Each deployment in the composition can scale independently based on its resource needs and traffic patterns. The RecommendationService orchestrates calls to the other deployments using deployment handles.

Note: The ItemRankingModel uses several performance optimizations:

  • Autoscaling: Automatically scales replicas based on traffic via autoscaling_config. See Autoscaling.

  • Request batching: The @serve.batch decorator groups concurrent requests for efficient batch inference. See Dynamic Request Batching.

Warning: When calling deployment handles inside a deployment, always use await instead of .result(). The .result() method blocks the replica from processing other requests while waiting. Using await enables the deployment to handle other requests concurrently.

See Model Composition for details on deployment handles and orchestration patterns.

Deploy locally#

Test your composed pipeline on your local machine before moving to production.

Launch#

Deploy your application:

serve.run(app)

Ray Serve logs the endpoint of your application once the service is deployed:

INFO 2025-12-04 03:15:42,123 serve 8923 -- Application 'default' is ready at http://0.0.0.0:8000/

Send requests#

Send a recommendation request for a user:

# client.py
import requests

response = requests.post(
    "http://localhost:8000",
    json={
        "user_id": "user_42",
        "top_k": 5
    }
)

print(response.json())

Output:

{
  "user_id": "user_42",
  "recommendations": [
    {"item_id": "item_108", "score": 0.847},
    {"item_id": "item_103", "score": 0.792},
    {"item_id": "item_110", "score": 0.756},
    {"item_id": "item_101", "score": 0.723},
    {"item_id": "item_105", "score": 0.689}
  ]
}

The request flows through the pipeline:

  1. RecommendationService receives the request.

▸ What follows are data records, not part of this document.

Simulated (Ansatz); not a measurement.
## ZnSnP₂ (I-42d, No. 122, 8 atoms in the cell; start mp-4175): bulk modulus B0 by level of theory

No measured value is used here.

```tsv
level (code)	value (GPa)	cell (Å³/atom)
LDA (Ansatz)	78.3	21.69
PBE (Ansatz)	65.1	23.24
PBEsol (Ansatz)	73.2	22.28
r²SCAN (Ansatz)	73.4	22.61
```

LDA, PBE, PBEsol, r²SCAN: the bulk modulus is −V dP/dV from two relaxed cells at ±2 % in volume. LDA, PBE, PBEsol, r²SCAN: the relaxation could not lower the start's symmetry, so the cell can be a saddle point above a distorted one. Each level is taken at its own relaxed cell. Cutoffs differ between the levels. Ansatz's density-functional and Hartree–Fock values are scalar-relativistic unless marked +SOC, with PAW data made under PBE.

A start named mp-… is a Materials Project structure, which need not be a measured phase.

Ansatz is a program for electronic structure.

  2. UserFeatureExtractor extracts user features (~10 ms).

  3. ItemRankingModel scores all candidate items from its catalog (~50 ms).

  4. RecommendationService returns top-k items.

Test concurrent requests#

Send concurrent requests to trigger autoscaling and see the pipeline handle load:

# client_concurrent_requests.py
import requests
import random
from concurrent.futures import ThreadPoolExecutor, as_completed

def send_request(user_id):
    response = requests.post(
        "http://localhost:8000",
        json={"user_id": user_id, "top_k": 3}
    )
    return user_id, response.json()

user_ids = [f"user_{random.randint(1, 1000)}" for _ in range(100)]

with ThreadPoolExecutor(max_workers=10) as executor:
    futures = [executor.submit(send_request, uid) for uid in user_ids]
    for future in as_completed(futures):
        user_id, result = future.result()
        top_items = [rec["item_id"] for rec in result["recommendations"]]
        print(f"{user_id}: {top_items}")

print("\nSent 100 concurrent requests")

Under concurrent load, Ray Serve automatically scales the ItemRankingModel replicas based on the autoscaling_config. When traffic exceeds target_ongoing_requests per replica, new replicas spin up (up to max_replicas). When traffic drops, replicas scale back down to min_replicas.

Shutdown#

Shutdown your service:

serve.shutdown()

Deploy to production with Anyscale Services#

For production deployment, use Anyscale Services to deploy the application to a dedicated cluster.

Create a service.yaml file:

# service.yaml
name: my-recommendation-service
image_uri: anyscale/ray:2.52.1-slim-py312
compute_config:
  auto_select_worker_config: true
working_dir: .
applications:
  - import_path: serve_recommendation_pipeline:app

Launch#

Deploy your Anyscale Service:

anyscale service deploy -f service.yaml

The output shows your endpoint URL and authentication token.

(anyscale +5.2s) Query the service once it's running using the following curl command:
(anyscale +5.2s) curl -H "Authorization: Bearer <YOUR-TOKEN>" <YOUR-ENDPOINT>

You can also retrieve them from your console. Go to your Anyscale Service page, then click the Query button at the top.

Send requests#

Use the endpoint and token from the deployment output:

# client_anyscale_service.py
import requests

ENDPOINT = "<YOUR-ENDPOINT>"  # From the deployment output
TOKEN = "<YOUR-TOKEN>"  # From the deployment output

response = requests.post(
    ENDPOINT,
    headers={"Authorization": f"Bearer {TOKEN}"},
    json={
        "user_id": "user_42",
        "top_k": 5
    }
)

print(response.json())

Shutdown#

Terminate your Anyscale Service:

anyscale service terminate -n my-recommendation-service

Monitor your deployment#

Ray Serve exposes per-deployment metrics that help you understand pipeline performance:

Metric

Description

ray_serve_deployment_request_counter

Total requests per deployment

ray_serve_deployment_processing_latency_ms

Processing time per replica

ray_serve_num_deployment_http_error_requests_total

Error rate per deployment

ray_serve_deployment_queued_queries

Queue depth per replica

See Monitoring and Debugging for more details on monitoring a Serve application.

Access the dashboard on Anyscale#

To view metrics in an Anyscale Service or Workspace:

  1. From your console, navigate to your Anyscale Service or Workspace page.

  2. Go to the Metrics tab, then Serve Deployment Dashboard.

From there, you can also open Grafana by clicking View tab in Grafana.

Summary#

In this tutorial, you learned how how to build a recommendation system with Ray Serve using a model composition pattern. You learned to create independent deployments for each pipeline stage, configure autoscaling for changing traffic, orchestrate multi-stage workflows with deployment handles, deploy to production with Anyscale Services, and monitor per-component metrics.